Treating Memory Management and Filesystems as One Topic

Technical Report CS-2011-04
April 2011

Please cite as: Hans-Georg Eßer, "Treating Memory Management and Filesystems as One Topic," University of Erlangen, Dept. of Computer Science, Technical Reports, CS-2011-04, April 2011.

Abstract: Teaching memory management aligned with filesystems in an Operating Systems course instead of treating them as separate topics can increase students’ understanding and improve their grades in end-of-term examinations. In a survey they also state that they like this method. This article describes modifications made to a classic course and the results gained through exam and survey evaluations.

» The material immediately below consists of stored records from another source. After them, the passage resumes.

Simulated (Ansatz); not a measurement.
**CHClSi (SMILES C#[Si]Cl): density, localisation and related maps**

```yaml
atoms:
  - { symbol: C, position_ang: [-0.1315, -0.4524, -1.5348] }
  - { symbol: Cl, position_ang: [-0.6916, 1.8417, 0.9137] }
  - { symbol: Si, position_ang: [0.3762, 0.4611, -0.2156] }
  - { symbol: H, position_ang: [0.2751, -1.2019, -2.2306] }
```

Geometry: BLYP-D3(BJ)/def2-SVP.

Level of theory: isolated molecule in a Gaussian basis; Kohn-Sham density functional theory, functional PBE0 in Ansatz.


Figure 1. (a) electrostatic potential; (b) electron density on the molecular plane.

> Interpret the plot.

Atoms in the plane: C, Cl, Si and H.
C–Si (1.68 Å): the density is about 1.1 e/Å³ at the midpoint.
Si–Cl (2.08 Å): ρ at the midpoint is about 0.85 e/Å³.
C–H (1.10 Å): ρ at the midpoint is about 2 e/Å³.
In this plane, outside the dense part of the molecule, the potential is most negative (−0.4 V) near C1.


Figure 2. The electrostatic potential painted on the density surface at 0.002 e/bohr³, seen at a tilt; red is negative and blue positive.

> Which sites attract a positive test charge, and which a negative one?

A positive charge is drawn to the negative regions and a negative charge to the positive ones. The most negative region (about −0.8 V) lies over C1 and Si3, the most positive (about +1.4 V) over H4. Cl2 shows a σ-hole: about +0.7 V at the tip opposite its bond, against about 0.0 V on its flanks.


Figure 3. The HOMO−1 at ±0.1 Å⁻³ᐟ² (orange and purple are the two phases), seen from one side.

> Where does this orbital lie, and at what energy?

Keywords: Operating Systems, Didactics, Memory Management, Filesystems

1  Introduction

When we gave an Introduction to Operating Systems (OS) course in summer 2009, we tested a new way of presenting the two topics Memory Management (MM) and Filesystems (FS) and evaluated the effects on the students.

Most classical OS courses contain a superset of these topics:

  • Processes (and Threads)
  • Scheduling
  • Synchronization and Deadlocks
  • Memory Management
  • Filesystems

Threads are not always part of an introductory OS course, since almost all relevant principles can be understood by exclusively looking at processes. Sometimes the filesystems are not treated within the first course and are left for a second course that deals with further aspects of OS. However, all courses known to us which do contain both memory management (MM) and filesystems (FS) keep these two topics separate.

We felt that there was a certain redundancy in treating MM and FS concepts separately. For example, in simple partitioning / allocation schemes, such as fixed size partitioning, where each process is given a fixed amount of memory or a file can use a fixed amount of disk space, students have to see identical concepts twice. Other examples are

  • contiguous allocation vs. non-contiguous allocation,
  • internal and external fragmentation,
  • using bitmaps to keep track of free areas (on disk or in memory), and
  • indirection (for keeping a list of blocks used by a file) vs. paging with split page tables.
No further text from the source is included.